If you have any female friends or family members who are considering a career in comedy, who don’t have the sense to say no when a guy asks if he can rub one out in front of them, you might need to pull them aside and try to talk some sense into them, because Louis CK is back doing standup, and I’d hate for him to have to sit down for another year and a half. I don’t even know if we have that much time left.
The other day, he received a standing ovation at something called Skankfest, in one of his first major appearances since it was revealed, er, confirmed, that he likes to polish the bishop while aspiring female comedians sit there and pretend not to be disturbed, and surreptitiously choke his chicken while he’s on the phone with them. He’s also done a show here in St. Louis, and the infamous set in which he brought up the excellent point that the Parkland, FL, gun control activist kids’ opinion shouldn’t matter just because they went to a school that got shot up—they weren’t even the ones that got shot!
Of course the worst people on the Internets were none too pleased, some of them pointing out that CK’s standing ovation doesn’t really count, because it was at a venue that doesn’t have any chairs, which is discriminatory against large brothers of a certain age, who might need to have a seat on occasion, while others alleged that comedy clubs still allowing Louis to perform is a workplace safety issue for female comedians who’d rather not watch him badger the witness—this despite the fact that the main incident from the New York Times story, as I recall, was at a hotel after the show, and he denies pleasuring himself while on the phone, which was smart, since that’s impossible to prove.

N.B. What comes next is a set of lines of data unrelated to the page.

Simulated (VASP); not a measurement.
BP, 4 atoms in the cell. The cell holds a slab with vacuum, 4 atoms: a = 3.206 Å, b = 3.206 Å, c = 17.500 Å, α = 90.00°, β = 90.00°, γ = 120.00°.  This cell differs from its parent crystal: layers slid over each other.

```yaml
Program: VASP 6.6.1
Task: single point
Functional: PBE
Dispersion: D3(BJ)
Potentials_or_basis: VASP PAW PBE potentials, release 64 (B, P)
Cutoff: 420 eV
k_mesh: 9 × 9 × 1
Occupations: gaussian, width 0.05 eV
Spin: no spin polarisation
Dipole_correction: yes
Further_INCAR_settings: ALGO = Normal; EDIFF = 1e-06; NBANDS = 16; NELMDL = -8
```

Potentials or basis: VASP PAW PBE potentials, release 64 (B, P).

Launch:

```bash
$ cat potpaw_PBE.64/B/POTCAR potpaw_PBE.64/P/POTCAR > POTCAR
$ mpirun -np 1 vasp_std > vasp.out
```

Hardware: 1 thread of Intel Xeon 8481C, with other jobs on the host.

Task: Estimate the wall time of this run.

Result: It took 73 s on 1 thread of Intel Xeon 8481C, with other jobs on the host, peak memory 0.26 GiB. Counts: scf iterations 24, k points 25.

Some of the most vocal anti-CK advocacy has been from female comedians no one ever heard of, whose real concern, as was the case with the girls who ratted him out to the Times, is that they could never dream of being as talented, or successful, as him. Arguably, the girls who had to watch him spank the monkey have a legitimate complaint, in that they suffered the ultimate sacrifice, for a woman, and they didn’t receive anything in exchange other than whatever benefit, if any, they derived from watching him beat his meat. (They must enjoy it on a certain level, right?) They were never going to make it in comedy, but Louis could have at least asked if they wanted some chicken fingers, or money for a cab ride home.
Just because you’ve received verbal consent in advance, thus rendering invalid any subsequent complaints about your actions, doesn’t absolve you of your obligation to be considerate.